Bamboo shoulder poles are a popular agricultural tool used in the daily lives of the Vietnamese people. It is also an image etched in the memories of many people and a symbol of cultural identity which is iconic among foreigners.
The country may be categorised as a wet rice civilisation. Both field bunds and village roads are small, so shoulder poles are often the only appropriate carrying device. They can be made of different materials, but are most commonly made of bamboo, which grows as widely as does the rice.
Despite changes brought on by industrialisation and modernisation, shoulder poles remain the main carriers of 80 percent of the rural population.
The beautiful and intriguing image of shoulder poles has attracted foreigners with inquiring minds. American writer E. Shillue noticed them with great interest immediately upon his arrival: ‘A vendor carries on her shoulder the most romantic thing in the East – a shoulder pole. She gently swings herself out of an alley’ (quoted from Country, published by University of Massachusetts Press in 1997). During the time under French colonialism, many French writers described with affection the scene in which rural women in rows carried vegetables and fruits in shoulder poles along the dikes.
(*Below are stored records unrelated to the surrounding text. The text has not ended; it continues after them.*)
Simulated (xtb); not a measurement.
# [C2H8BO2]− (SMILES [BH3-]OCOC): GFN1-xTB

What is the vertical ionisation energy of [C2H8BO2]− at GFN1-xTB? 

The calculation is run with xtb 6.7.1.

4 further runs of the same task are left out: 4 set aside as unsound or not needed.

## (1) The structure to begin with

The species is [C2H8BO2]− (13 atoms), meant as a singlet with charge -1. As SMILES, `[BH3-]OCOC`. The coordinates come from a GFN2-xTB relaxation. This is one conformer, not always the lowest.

It requires effort to produce an appropriate shoulder pole for a given job. According to poet Thanh Hao, who is famous for poems about traditional rural life, an appropriate bamboo tree for making a shoulder pole should not be a big one with short tops that is infested with ants. The stem near the root, with seven or nine even culms, is used for making shoulder poles. It is a taboo to make a shoulder pole with an even number of culms, as it is thought that these shoulder poles are not good for business and do not bring good fortune. It is also said that inappropriate shoulder poles not only cause pain in the shoulder, but also bring bad luck and hardship.
Bamboo shoulder poles are used as a metaphor for burning shoulders in a poem by Nguyen Du (Don ganh tre chin ran hai vai).
City dwellers, who used to carry rice with shoulder poles in support of the national fight against French colonialism or to haul soil in the socialist working campaigns of the 1970s and 1980s, must have little love for the tools. Meanwhile, women have walked dozens of kilometres to market carrying twenty- or thirty-kilogram loads in shoulder poles for generations.
Shoulder poles and ropes for suspending objects symbolise the relationship between husband and wife, which cannot be broken, and the wives who shoulder the responsibility of taking care of their husband’s family.
Shoulder poles are also imprinted on the memories of rural residents as integral to their lives, as they are used when they go to market, when they build homes and when they carry things to festivals, weddings and funerals. They have also contributed to fighting against invaders throughout the nation’s history.